Chronic excess dominates US pig sector

Thursday, 10 June, 1999

By Joanna Newman

CHRONIC oversupply continues to plague the US pig industry and analysts warn that the market could see a repeat of 1998 unless demand picks up substantially.

Producers are clutching at hopes that an imminent political breakthrough in Kosovo could lead to more US food-aid to Russia, which could help shift Americas record-high frozen pork inventories.

Since the 13% drop in lean hog futures during May, the Chicago contracts have managed to hold steady in early June.

The Chicago June lean hog contract closed at 51.1 cents/lb on Tuesday, 8 June, almost unchanged from 51.5 cents a week earlier. There is still considerable nervousness over the short-term outlook for prices.

Futures prices are trading at a substantial premium to the cash equivalent.

Commentators argue that given the poor market fundamentals, futures are more likely to drop to meet cash, to close the differential with the derivatives.

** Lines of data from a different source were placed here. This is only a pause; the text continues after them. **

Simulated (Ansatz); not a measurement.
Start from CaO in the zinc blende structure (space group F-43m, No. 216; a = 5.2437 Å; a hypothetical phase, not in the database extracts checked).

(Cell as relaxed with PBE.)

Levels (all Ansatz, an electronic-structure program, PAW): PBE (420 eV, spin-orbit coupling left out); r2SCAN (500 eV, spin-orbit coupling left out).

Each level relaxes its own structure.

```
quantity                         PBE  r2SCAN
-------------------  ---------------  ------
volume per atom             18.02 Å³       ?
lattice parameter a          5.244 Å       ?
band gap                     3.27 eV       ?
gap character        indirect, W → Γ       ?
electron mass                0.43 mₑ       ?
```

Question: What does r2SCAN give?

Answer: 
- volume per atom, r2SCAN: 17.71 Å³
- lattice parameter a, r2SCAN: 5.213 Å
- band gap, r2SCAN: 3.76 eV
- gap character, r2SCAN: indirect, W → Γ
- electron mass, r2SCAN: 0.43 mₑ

On a more positive note, the jump in beef and cattle prices in recent weeks has made pork more competitive at the retail end of the chain and pork may be able to snatch market-share from beef this summer.

This trend may be encouraging packers to accept higher offers for market-ready pigs.

Slaughterhouses are paying 48.0-48.5 cents/lb on a cash basis for live pigs, up one cent from a week ago.